During the discussion of times, detective Klinkhart determined that the fire Bob set could not have been the blaze that was discovered burning early on Sunday morning. He surmised that Lawson must have returned to the building later and re-lit the fire.
The newspaper delivery driver who called in the fire corroborated this. She said there was a
white SUV parked nearby. The driver, a man, appeared to be watching the building burn.
Bob agreed to show detectives the dump site and led them to the location. By that time, it was in the middle of winter. Several feet of snow covered the ground, preventing an immediate search. While the investigators waited for spring thaw, they took steps to strengthen their case. Bob agreed to make recorded phone conversations with Lawson, who was still in prison. During the recorded conversations, Lawson was cagey.
He didn't wanna talk to his brother about the crime. But also wanted Bob not to cooperate with the police. Bob said he was having problems living with what they had done and wanted to understand what had happened. Lawson told Bob that Bethany had walked in on him as he was cutting up a package of cocaine.
He was holding her at gunpoint when the gun went off and accidentally shot her. Bob asked why the girl was naked. Lawson said he made her strip so she couldn't run away. When they were done running the wires against Lawson, detectives had him saying many suspicious things and a few statements directly showing his culpability in murdering Bethany Correira.
In May, the ground had cleared at the body dump site. Detectives, crime scene, and search teams converged on the location. They searched the area for several days. In the end, they discovered Bethany's skeletal remains scattered across the forest floor where animals had dragged them. They also recovered many clothing items and distinct jewelry known to belong to Bethany. The site turned out to be only 40 miles from the Talkeetna homestead where Bethany grew up. They notified her family as the search was wrapping up. Family members responded to the location to talk to people who recovered their daughter and to thank them.
With the search complete Lawson was charged with the murder of Bethany Correira. As the trial approached, Bob felt increasingly guilty for assisting in the investigation.
One day, shortly before he was to testify, he parked his car in the garage at his home, closed
the garage door, and left the engine running. Bob left a note saying he couldn't bear to testify against his brother. Bob's suicide left a hole in the prosecution case. Without his testimony, the judge would exclude from consideration much of the firsthand account of the events.
Luckily, statements on the wire were allowed in. At trial, the prosecution presented as much as it could of the theory that Lawson intentionally attacked and murdered Bethany Correira. The defense tactic was to admit that Lawson had shot Bethany, but to say it was a complete accident. They explained the coverup as a misguided attempt to avoid the consequences.
The jury deliberated for four days and convicted Lawson of second degree murder. Because of the lack of testimony, they acquitted him of arson and kidnapping.
After the main trial, in a separate hearing, the jury was asked whether to convict Lawson of a felon in possession of a firearm. They did after learning the felony conviction was for a prior rape. That prior rape had been excluded from the main trial.
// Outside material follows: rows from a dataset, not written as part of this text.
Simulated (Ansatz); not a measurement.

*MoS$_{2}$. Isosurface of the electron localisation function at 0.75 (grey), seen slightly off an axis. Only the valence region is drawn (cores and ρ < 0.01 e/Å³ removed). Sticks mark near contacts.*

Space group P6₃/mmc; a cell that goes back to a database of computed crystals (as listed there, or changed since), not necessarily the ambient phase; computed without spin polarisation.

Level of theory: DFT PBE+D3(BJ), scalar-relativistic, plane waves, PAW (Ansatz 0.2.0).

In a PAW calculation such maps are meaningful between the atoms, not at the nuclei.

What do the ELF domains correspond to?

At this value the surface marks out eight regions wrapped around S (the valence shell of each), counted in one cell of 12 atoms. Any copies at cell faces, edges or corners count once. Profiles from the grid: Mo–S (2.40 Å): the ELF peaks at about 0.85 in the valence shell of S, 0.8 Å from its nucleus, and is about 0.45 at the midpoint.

Anchorage Judge John Suddich had access to all of the information that was suppressed at trial. At sentencing, he told Lawson that he was undoubtedly guilty of murder in the first degree and much more. The judge said he was determined to issue a sentence, commensurate it with the true nature of his crime, and gave Lawson 99 years.
Discussion
Mark, why did you pick this case to do an episode?
Mark: This is a landmark case in my career. I wasn't the case officer, but I helped in certain parts, and it was the first major case that occurred after I went to the detectives. The case had a huge impact on Anchorage.
There's a lot of interest in it in the media. It caught public attention. I've talked about the case of Sophie Sergi, a young woman who is murdered at the University of Alaskan in Fairbanks. And her case was similar in effect for that city. Almost a cautionary tale. What can happen to girls and young women in a state where people like to think of themselves as having an old-fashioned sensibility, people helping people and being neighborly.
These cases, if they don't shatter that fallacy, they certainly damage it
Marcy: and it should be damaged. The fact that Alaska has dismal statistics on victimization of women, and there are a lot of stories like Bethany's. Another one that comes to mind. When we moved to Anchorage, the city was covered with billboards that said, who killed Bonnie? Asking for information about the rape and murder of Bonnie Craig.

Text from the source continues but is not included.